Cartoon exhibit brings artist past his fears, into Germany
Jordan Gorfinkel recently accepted a challenge: to prepare 40 panels recounting the last 100 years of Jewish life in Munich.
By TOBY AXELROD / JTA
In a panel of Jordan Gorfinkel's "Everything's Relative" comic strip, Holocaust survivor Zayds explains why he won't visit Germany.
"I'm trying not to remember vhut everyvun else must not forget," says Zayds, who appears larger than life on the walls of the new Jewish Museum in Munich.

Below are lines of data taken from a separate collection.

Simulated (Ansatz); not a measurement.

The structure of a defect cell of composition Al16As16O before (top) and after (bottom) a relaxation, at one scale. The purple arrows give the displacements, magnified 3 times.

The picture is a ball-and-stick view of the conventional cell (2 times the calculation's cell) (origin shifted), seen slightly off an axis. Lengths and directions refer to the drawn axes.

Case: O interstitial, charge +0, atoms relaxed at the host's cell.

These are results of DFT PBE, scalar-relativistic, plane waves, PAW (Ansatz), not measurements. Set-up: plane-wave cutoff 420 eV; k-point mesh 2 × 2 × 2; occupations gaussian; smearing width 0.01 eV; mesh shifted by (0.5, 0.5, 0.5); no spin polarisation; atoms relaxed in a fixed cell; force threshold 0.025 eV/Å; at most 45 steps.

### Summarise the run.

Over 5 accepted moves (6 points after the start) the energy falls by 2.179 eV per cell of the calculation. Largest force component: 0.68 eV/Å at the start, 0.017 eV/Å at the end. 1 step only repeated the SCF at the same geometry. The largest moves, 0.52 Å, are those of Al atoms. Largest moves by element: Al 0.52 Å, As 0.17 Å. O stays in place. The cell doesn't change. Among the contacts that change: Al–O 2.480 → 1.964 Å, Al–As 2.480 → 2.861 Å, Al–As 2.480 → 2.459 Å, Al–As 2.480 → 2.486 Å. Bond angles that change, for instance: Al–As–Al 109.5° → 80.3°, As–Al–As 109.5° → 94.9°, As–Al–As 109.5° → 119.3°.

The cartoon Zayds eventually goes to Germany. But the person he's based on - Gorfinkel's father-in-law, Nathan Burzinski - can't do it.
"It's not the ribbon tied into the neat bow that, being a writer, I wanted," Gorfinkel said before leaving Cleveland to attend the museum's March 22 gala opening. "But it's revealing and truthful. In fiction, it's easy to take a Holocaust survivor back to Germany. I just draw it that way. Reality isn't so cushy."
Gorfinkel knows how to roll with the punches, and to deliver punch lines: He's been doing it for more than 10 years. But recently he accepted a challenge that took him to the far reaches of his skills: to prepare 40 panels recounting the last 100 years of Jewish life in Munich.
The cartoons are silk-screened on the walls of the museum and can be read from 50 feet away, says Gorfinkel, who is more accustomed to seeing his work postage stamp-sized.
It was "a huge responsibility," Gorfinkel told JTA in a telephone interview. "I am trying my best to be constructive, positive and good for the Jews."
The new city museum, which officially opened March 23, is part of Munich's new Jewish community center, with a synagogue, schools and cafe. The project is the brainchild of local Jewish leader Charlotte Knobloch, who is president of the Central Council of Jews in Germany.
Museum director Bernard Purin wants visitors to learn about local Jewish life, history and religion. He thought comic art would be a good form to deal with contemporary issues and approached Gorfinkel in 2005.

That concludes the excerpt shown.